Search: Facets as Words instead of Strings [JIRA CVRE-198]

CENDARI / editorsnotes

Note-taking environment for the CE

GNU Affero General Public License v3.0

2 stars 0 forks source link

Search: Facets as Words instead of Strings [JIRA CVRE-198] #199

Closed ghost closed 8 years ago

ghost commented 8 years ago

Following Project Facets are available in search when I filter for "Repository" facet:

europeana (4306) european (4054) library (4054) newspapers (4054) project (4054) the (4054) The European Library & Europeana - Newspapers Project (494) Europeana (221) archives (157) hub (157)

Good facets are however:

The European Library & Europeana - Newspapers Project (494) Europeana (221)

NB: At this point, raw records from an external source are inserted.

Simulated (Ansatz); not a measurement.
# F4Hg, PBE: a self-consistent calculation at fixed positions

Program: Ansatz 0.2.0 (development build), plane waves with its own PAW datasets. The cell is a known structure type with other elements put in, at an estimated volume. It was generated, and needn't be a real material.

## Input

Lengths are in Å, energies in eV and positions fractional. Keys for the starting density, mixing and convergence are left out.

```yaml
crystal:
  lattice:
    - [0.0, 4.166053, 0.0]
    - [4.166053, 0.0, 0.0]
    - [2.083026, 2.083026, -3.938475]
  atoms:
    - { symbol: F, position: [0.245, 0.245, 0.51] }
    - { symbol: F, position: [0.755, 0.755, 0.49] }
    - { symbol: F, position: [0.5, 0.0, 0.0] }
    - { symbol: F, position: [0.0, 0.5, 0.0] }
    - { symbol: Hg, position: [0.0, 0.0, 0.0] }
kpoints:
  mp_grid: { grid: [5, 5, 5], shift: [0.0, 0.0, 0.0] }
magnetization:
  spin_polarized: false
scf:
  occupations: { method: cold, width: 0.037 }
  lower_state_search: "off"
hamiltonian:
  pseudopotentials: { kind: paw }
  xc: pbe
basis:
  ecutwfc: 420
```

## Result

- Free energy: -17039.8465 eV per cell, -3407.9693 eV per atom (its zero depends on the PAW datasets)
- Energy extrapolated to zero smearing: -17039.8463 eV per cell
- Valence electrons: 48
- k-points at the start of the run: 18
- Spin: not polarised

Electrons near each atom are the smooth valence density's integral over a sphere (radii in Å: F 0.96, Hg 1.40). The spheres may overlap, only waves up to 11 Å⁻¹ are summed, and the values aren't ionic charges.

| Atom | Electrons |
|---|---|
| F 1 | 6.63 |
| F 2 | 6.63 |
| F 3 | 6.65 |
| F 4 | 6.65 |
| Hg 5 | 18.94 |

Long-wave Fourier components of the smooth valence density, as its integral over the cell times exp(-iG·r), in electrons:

Other facets should be removed and should not be word-based, as they are provided as single string with multiple words in "project" field in the Json document.

reported by NatasaBulatovic on 2015-12-15T00:28:27.611+0100

ghost commented 8 years ago

Same problem with other Facets as well, e.g. for "Publisher" Json document contains single field (encoded UTF) :

"publisher": ["Hlutaf\u00e9lag \u00e1 Siglufir\u00f0i, 1916-1919"],

all words are created as separate facets in publisher.

NatasaBulatovic on 2015-12-15T00:32:14.609+0100

ghost commented 8 years ago

This comes from a bug in Litef that writes in elasticsearch in the wrong table/type. If it were writing in the table called 'document', the entries would be correctly indexed, but if it writes in a table/type with no mapping/schema, the entries are analyzed and split by word. There are only two types/tables that should be used in the cendari index of elasticsearch, 'document' and 'entity'. The deliverable 9.1 only describe the "document" type, which is the one Litef should use.

Jean-DanielFekete on 2015-12-22T11:15:44.858+0100

ghost commented 8 years ago

Sorry, but there is not "document" type for index in 9.1 Deliverable - it says "our top-level index in Elastic search is called CENDARI and contains all the indexed data." Next, it specifies the fields only.

Litef puts to elastic service in "/cendari/resource/resource-id" as it was not otherwise specified. To make sure Litef changes correctly, please confirm, that the index should be

/cendari/document/resource-id

whereas, I hope resource-id from NTE will never be same with the resource-id from CKAN

NatasaBulatovic on 2015-12-22T11:32:34.375+0100

ghost commented 8 years ago

On page 14 of the document, the mapping is described, along with the name of the type: "document"

Appendix A: ElasticSearch Mapping

Yes, the elasticsearch path should be: /cendari/document/resource-id

This resource id is the URI to the resource that will be accessed when the user clicks on the link. It can only be duplicated if both Litef and the NTE index the same URI, which does not happen.

Jean-DanielFekete on 2015-12-22T11:39:04.032+0100